Cisco clears final major hurdle in $4.5B deal to buy Acacia

In a deal that has been brewing since 2019, Cisco has garnered the final regulatory approval for its $4.5 billion deal to buy Acacia. Reuters reported Tuesday morning that the Chinese government’s State Administration for Market Regulation (SAMR) has approved the merger. Cisco had previously gained regulatory approval for the deal, which was first announced in 2019 with a price tag of $2.6 billion, from the United States, Germany and Austria.

SAMR became the final hurdle for Cisco to clear in order to get the deal done. In July, both companies issued a press release that said the merger was awaiting approval from SAMR, and that "Cisco and Acacia remain actively engaged with SAMR and expect the acquisition to receive regulatory clearance."

According to Reuters, SAMR said the deal could go forward as long as Cisco and Acacia continued to service existing contracts in China, as well as continue to supply companies in China “in accordance with the principles of fairness, reasonableness and non-discrimination”.

Cisco and Acacia expect the new deal to close in the first calendar quarter of this year, subject to the usual closing conditions and sign-off by Acacia's shareholders. Once the deal is closed, Acacia CEO Raj Shanmugaraj and his employees will join Cisco's optics business.

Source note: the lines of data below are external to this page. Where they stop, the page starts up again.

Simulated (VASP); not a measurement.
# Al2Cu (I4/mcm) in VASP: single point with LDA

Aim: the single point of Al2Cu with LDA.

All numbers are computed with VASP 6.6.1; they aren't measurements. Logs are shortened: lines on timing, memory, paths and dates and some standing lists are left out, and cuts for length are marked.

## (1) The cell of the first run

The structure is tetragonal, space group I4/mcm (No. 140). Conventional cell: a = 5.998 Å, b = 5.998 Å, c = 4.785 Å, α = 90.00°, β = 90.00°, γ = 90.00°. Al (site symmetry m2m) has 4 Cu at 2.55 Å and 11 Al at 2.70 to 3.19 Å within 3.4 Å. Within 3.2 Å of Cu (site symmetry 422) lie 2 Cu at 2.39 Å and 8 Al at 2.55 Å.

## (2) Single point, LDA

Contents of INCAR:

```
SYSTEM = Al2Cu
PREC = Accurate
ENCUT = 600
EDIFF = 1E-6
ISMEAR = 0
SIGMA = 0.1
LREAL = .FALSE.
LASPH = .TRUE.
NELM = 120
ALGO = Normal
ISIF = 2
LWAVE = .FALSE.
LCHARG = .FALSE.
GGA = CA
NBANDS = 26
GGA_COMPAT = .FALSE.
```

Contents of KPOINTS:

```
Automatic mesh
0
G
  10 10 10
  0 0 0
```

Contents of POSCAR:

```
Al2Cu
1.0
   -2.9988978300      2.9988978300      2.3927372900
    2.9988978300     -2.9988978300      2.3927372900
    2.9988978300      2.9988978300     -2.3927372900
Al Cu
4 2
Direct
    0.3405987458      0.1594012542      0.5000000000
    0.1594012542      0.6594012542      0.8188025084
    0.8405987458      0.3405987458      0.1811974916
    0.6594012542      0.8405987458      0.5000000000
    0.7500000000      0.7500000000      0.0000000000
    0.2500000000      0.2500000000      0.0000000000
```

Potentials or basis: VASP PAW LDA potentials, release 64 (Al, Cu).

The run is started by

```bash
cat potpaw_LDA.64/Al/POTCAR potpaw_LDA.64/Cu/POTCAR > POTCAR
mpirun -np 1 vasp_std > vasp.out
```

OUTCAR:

"We believe that the acquisition of Acacia by Cisco will further enhance Cisco’s silicon and optics portfolios, and will help accelerate the trend toward coherent technology and pluggable solutions while accommodating a larger footprint of customers worldwide," according to a letter to Acacia's customers that was signed by executives from both companies. "The team at Acacia will continue operating our business consistent with our practice prior to Cisco’s acquisition announcement, in order to continue to support your business needs through closing. Both Acacia and Cisco are looking forward to the combined benefits that we believe we will be able to provide to all of our customers upon completion of the acquisition."

Cisco now has Acacia back in the fold for its "Internet for the Future" portfolio, which includes its own solutions across silicon, optics and software. With its deep expertise in coherent optics, Acacia will be a foundational pillar in Cisco's core networking strategy. For its part, Acacia was able to convince Cisco that it's a much more valuable company than it was when the deal was first struck.

RELATED: Cisco and Acacia move forward on merger but price tag goes up to $4.5B

Last week, Cisco announced it had upped its offer for coherent optical vendor Acacia from $70 per share to $115 per share in cash, or roughly $4.5 billion on a fully diluted basis, net of cash and marketable securities.

Earlier this month, Acacia attempted to scrap the first deal last wee by saying Cisco didn't get regulatory approval from SAMR by the deadline.  Following on the heels Acacia's announcement, Cisco said the same day that it was seeking confirmation from the Delaware Court of Chancery that it had met all conditions for the closing of its acquisition of Acacia Communications, including China.

Following Acacia's announcement, Cisco sued Acacia in Delaware Chancery Court. After a hearing, Chancellor J. Travis Laster granted Cisco's request for a restraining order and to expedite the proceedings, according to a story by Bloomberg.

RELATED: Judge grants temporary court order to block Acacia from ending $2.6B deal with Cisco

Cisco put out a press release after Acacia's that said it was notified by SAMR on ahead of the Jan. 8 deadline that the agency had determined that its submission was "sufficient to address the relevant competition concerns."

RELATED: Acacia strikes back; files counterclaim against Cisco

Acacia then filed its answer and "affirmative defenses" in response to the complaint filed by Cisco in the Delaware Court of Chancery. At the same time, Acacia also filed a counterclaim against Cisco that sought a "declaration that it validly terminated the merger agreement with Cisco because the required Chinese regulatory approval was not obtained and the merger did not close before the agreed-upon termination date under the agreement."